What is Discriminant Validity? How to Check Discriminant Validity with different methods in SmartPLS

Discriminant validity is the statistical check that each latent construct in a questionnaire-based study is truly distinct from the others—so “O” is not just measuring the same underlying thing as “OP,” and so on. That distinctiveness matters because constructs in social science models often overlap conceptually, and without discriminant validity tests, the measurement model can end up treating different constructs as if they were interchangeable.

A common starting point is the Fornell–Larcker criterion, which compares each construct’s shared variance with its correlations to other constructs. The method uses the square root of AVE (average variance extracted) for a construct and requires that this value be larger than the construct’s correlations with all other constructs. In the example, the square root of AVE for construct O is 0.793, and the correlation between O and OP is 0.633—so 0.793 exceeds 0.633, supporting discriminant validity for O. The same logic is applied to OP: its square root of AVE is 0.861, and its correlations with other constructs (like O at 0.633 and the additional construct ASR at 0.575) remain lower than 0.861. When the square root of AVE for each construct sits above its cross-construct correlations, the model indicates that within-construct variance dominates shared variance, which is exactly what discriminant validity is meant to capture.

The transcript then adds a third construct (ASR) to show how the comparisons scale. For each construct, the square root of AVE must exceed correlations with every other construct in the model. An Excel-style table is used to make the rule concrete: the square root of AVE for ASR is higher than its correlations with O and OP, and the square root of AVE for O and OP is likewise higher than their respective correlations with the remaining constructs. When all these pairwise checks hold, discriminant validity is considered established.

Two additional methods are presented. First is HTMT (heterotrait–monotrait ratio), described as more widely used in current journals. HTMT relies on indicator correlations across constructs (heterotrait) versus within the same construct (monotrait). The decision rule is straightforward: HTMT values should be below 0.85, or sometimes a more liberal threshold of 0.90. In the example, the HTMT ratio between ASR and O is within the acceptable range, so discriminant validity passes.

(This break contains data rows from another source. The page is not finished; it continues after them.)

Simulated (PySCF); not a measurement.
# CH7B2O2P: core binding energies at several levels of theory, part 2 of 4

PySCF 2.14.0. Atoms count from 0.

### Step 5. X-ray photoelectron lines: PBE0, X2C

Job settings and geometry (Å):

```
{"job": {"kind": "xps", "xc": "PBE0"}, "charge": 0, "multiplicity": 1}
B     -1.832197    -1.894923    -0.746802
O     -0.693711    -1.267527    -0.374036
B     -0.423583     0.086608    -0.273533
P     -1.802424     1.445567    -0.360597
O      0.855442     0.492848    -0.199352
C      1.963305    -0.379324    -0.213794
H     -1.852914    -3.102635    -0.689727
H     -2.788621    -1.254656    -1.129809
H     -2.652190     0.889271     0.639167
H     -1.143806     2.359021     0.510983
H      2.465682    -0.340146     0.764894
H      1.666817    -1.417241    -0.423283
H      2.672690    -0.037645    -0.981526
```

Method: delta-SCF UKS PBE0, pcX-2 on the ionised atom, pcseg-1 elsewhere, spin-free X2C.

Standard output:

Second is cross loading. Here, each indicator should load highest on its own parent construct rather than on other constructs. The transcript walks through indicator-level loadings: for ASR1, the loading is strongest under ASR (0.869) and drops when placed under O or OP, and the same pattern holds for the other ASR indicators. For the O indicators, loadings are higher on O than on ASR or OP, and for OP indicators, loadings are highest on OP (e.g., 0.804) rather than on the other constructs. If discriminant validity were failing—such as when an indicator’s loading on the wrong construct becomes comparable to its loading on its own construct—then the indicator should be removed. The guideline given is to look for cases where the difference between the highest and second-highest loadings is less than 0.10; even if the difference is slightly above 0.10 (like 0.11 or 0.12), the transcript advises caution because the separation may still be weak.